IPOPHL, PCCI honor socially-responsive Filipino intellectual property

22 October 2018

The Intellectual Property Office of the Philippines and the country’s largest business organization, the Philippine Chamber of Commerce and Industry (PCCI)  once again recognised Filipino inventors / IP creators on Thursday, conferring the Alfredo M. Yao (AMY) National Intellectual Property Awards, now on its 9th year.

True to the award’s goal to recognize socially relevant inventions by Filipinos, the AMY Awards this year were granted to three technologies responding to food sustainability, production of alternative fuels, and special needs solutions.

“This continuing partnership with the country’s largest business group, sustained now on its 9th year, is a testament to both government and industry’s unwavering support to Filipino ingenuity and innovation.  We hope these socially-responsive intellectual property may redound to those who will benefit from them the most - the general public,” said IPOPHL Director General Josephine R. Santiago, following the AMY National IP awarding ceremony, held as part of PCCI’s 44th Philippine Business Conference.

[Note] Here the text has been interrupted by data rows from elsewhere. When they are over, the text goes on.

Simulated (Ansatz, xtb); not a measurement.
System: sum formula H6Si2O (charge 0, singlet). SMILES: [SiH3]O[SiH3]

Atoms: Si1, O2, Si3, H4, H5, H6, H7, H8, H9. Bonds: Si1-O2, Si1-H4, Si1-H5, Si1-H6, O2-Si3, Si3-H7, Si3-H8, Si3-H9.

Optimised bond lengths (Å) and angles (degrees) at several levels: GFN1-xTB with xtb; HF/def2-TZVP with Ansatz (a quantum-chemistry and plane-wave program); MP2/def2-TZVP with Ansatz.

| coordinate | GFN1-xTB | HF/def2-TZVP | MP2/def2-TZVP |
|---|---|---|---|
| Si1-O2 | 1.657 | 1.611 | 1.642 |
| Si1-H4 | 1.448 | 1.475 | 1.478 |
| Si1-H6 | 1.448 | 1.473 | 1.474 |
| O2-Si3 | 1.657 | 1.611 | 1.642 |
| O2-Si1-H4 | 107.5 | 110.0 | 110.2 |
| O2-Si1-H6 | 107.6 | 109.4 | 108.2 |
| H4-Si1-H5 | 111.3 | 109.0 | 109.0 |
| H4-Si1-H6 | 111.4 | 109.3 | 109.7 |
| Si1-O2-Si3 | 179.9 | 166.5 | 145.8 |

The Awards are spearheaded by the PCCI, who provides financial and organizational backing yearly for the awards, as well as serve as the main judges. The IPOPHL assists in the conduct of prior art search - or search to help determine an invention’s novelty - on the entries, as well as provision of the trophies since 2009.

Upon IPOPHL’s commissioning,  famed sculptor Eduardo Castrillo - the artist behind iconic, public monuments such as the EDSA Monument and the Pinaglabanan Shrine - designed the AMY National IP trophies.

This year, the AMY National IP Awards received a total of 52 entries across the Professional, Collegiate, Youth, and Special Awards categories.

In the Professional category, six inventions were short-listed from a batch of 30 submissions.  In the Collegiate category, five inventions were chosen from an initial pool of 16 entries. Of the five submissions in the Special Awards, three made it to the finals. The Youth category this year did not merit evaluation due to lack of formal requirements in the submitted entry.

A grand winner, per category, was selected from the group of finalists:

  • From the collegiate category, a post-harvest processing system for foxtail millet (an ‘alternative grain’ to rice) by a team of inventors led by John Renzap Barba of Bicol University  garnered the top prize;

In the professional level, the crude bio-ethanol distiller using rice husk as fuel, invented by a group led by Alexis Belonio and Manuel Regalado of PhilRice,  beat out five other finalists;and

in the Special awards, the inclusive innovation of entrepreneur/inventor Dante Olivar - a remote control for electronic devices geared for persons with arthritis and hand mobility problems -  bested others in the category. While the remote control caters towards this demographic, Mr. Olivar relays that the remote is equipped with learning technology, thus enabling it to mimic the signals of other appliances’ remote controls, and can become a household’s only remote control.

AMY IP Awards annually recognizes Filipino-owned IPR owners of patents, utility models, industrial designs (and trademarks) that have contributed or have the potential to contribute to economic growth and development.